The hostility in Congress toward core American industry, vs the golden boyz of the fraud & banking industry, is appalling but not surprising.

The elites' contempt for anything not coastal goes back decades. JFK considered Henry Ford a rube and treated the Detroit barons with contempt. Some will argue that the Kennedy arrogance was a major contributor to his getting snuffed, since he also treated LBJ like an office boy and fellow midwest/midsouth rube. Which he was, but it doesn't pay to cross Lyndon too many times.

The Company That Can Do No Wrong, Golddigger Sacks America, is the one that has been engineering the selling off or long-term leasing of core infrastructure like toll roads, lotteries, etc.

The wise and honest men running Chicago recently cashed out their parking meter system for $1 billion in immediate cash for a long term lease by a private corporation.
This is the sort of thinking that got us into this financial mess to begin with, running up the credit card with no way to pay it back.
As one visionary city councilman said, "Where else can you get a wad of $1 billion all at once?"
Does anyone think that money will be spent responsibly?
What will they do in 15--or five--years when they need more money?

But Golddigger Sacks America is making hundreds of millions working the deals to lease out American territory to foreign entities. Who's to say the next step isn't some Spanish militia stopping all vehicles on "their" road to search for "unauthorized" material?

This is probably illegal, it is certainly indecent and ill-advised regarding the maintenance of national sovereignty. But niether party seems interested in core American values like hard work, honesty, saving for the future vs. ringing up the plastic, too much to mention here.

It is a fact that $15 or $50 billion is a drop in the bucket compared to what the feds have illegally and unconstitutionally sent out to God knows who--probably some Chinese banks are involved, they will try to keep this all a secret--and the hippocrites in Congress criticize the auto execs for doing, on a very small scale, what Congress and the sectreas have done on a massive scale.

If American Express can wave a magic wand and become a bank and thus become eligible for free unaccountable untraceable money, the auto companies with their captive finance companies which by the way also grant home mortgages--GMAC, anyone??--are CERTAINLY eligible to wave that same magic wand.

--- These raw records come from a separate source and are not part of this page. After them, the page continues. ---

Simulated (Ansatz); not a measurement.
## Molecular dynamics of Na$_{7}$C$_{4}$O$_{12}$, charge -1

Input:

Which is what any of them with ball one should do, despite Congress' criticism of their even speaking of such an unethical act.

IMO that is exactly what the auto industry should do. But the East Coast Mafia that stretches from NYC to DC and is all in bed together, sometimes literally, would be outraged, outraged!! if anyone were to think of such an unethical act.

The problem is not Wall Street, it is not banking, it is the mobsters in Congress and the White House who have already bankrupted the nation and still spend as if their credit cards had no limit and no bill due.

The bill is coming due, however.

Meanwhile, does anyone remember the steel industry?

America needs its core industries, as another poster noted, all foreign industrial powers subsidize their core industries and it is time for the USA to do so in a way that maximizes the capitalist system and minimizes government interference.